Monday, March 19, 2012

Pre-Production Research: Sidney Lumet

Sidney Lumet on set in 1967. 

One of the most celebrated and gifted directors of the age, Sidney Lumet  also had the distinction of writing one of the greatest books ever written on film making. Making Movies was the simple title and having read it is nearly as good as having had a personal tête-à-tête with Lumet on each step of his artistic process.

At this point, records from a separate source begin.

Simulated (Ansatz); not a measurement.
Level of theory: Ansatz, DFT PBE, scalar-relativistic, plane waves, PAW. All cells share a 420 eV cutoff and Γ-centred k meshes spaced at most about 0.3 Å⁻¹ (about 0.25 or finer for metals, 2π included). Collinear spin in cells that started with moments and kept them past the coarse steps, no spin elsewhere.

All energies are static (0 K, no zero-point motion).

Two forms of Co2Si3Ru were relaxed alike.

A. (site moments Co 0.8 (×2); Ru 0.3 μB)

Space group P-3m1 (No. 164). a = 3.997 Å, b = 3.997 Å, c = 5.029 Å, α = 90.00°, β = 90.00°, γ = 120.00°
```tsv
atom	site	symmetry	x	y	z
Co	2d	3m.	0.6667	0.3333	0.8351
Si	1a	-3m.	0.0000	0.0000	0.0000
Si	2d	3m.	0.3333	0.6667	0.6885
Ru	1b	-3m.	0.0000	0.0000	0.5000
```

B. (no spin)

 Lumet came to Hollywood from television and by  first feature film he had already gained a nomination for Best Director by the Academy of Motion Picture Arts and Sciences. Despite great acclaim with critics and audiences throughout his lengthy career, the famed film maker frequently spoke out against auteur theory and attributed his success to the collaborative efforts of his production team. He frowned upon the way other directors would dismiss the ideas and vision of the writers, actors, and cinematographers.

 Lumet developed an artistic process over his 56 year career which he divulged liberally throughout his life. For the sake of this essay only two main aspects will be examined. The information as it pertains to pre-production will be separated thusly:

The Script

Lumet admitted that though it sometimes resulted in bad films, he would choose the films he wanted to do instinctively - rarely reading a script twice before he had made his mind up. (Making Movies pg. 12)  He was careful to read each screenplay in one sitting to capture the flow of the story. The initial exposure to the story was never heavily analyzed, rather he would allow the mood and tempo to "wash over" him. (MM pg. 13)  

He chose his films for many different reasons and from several different sources. One film was chosen simply so he could work with a certain cinematographer and learn to better direct films in color.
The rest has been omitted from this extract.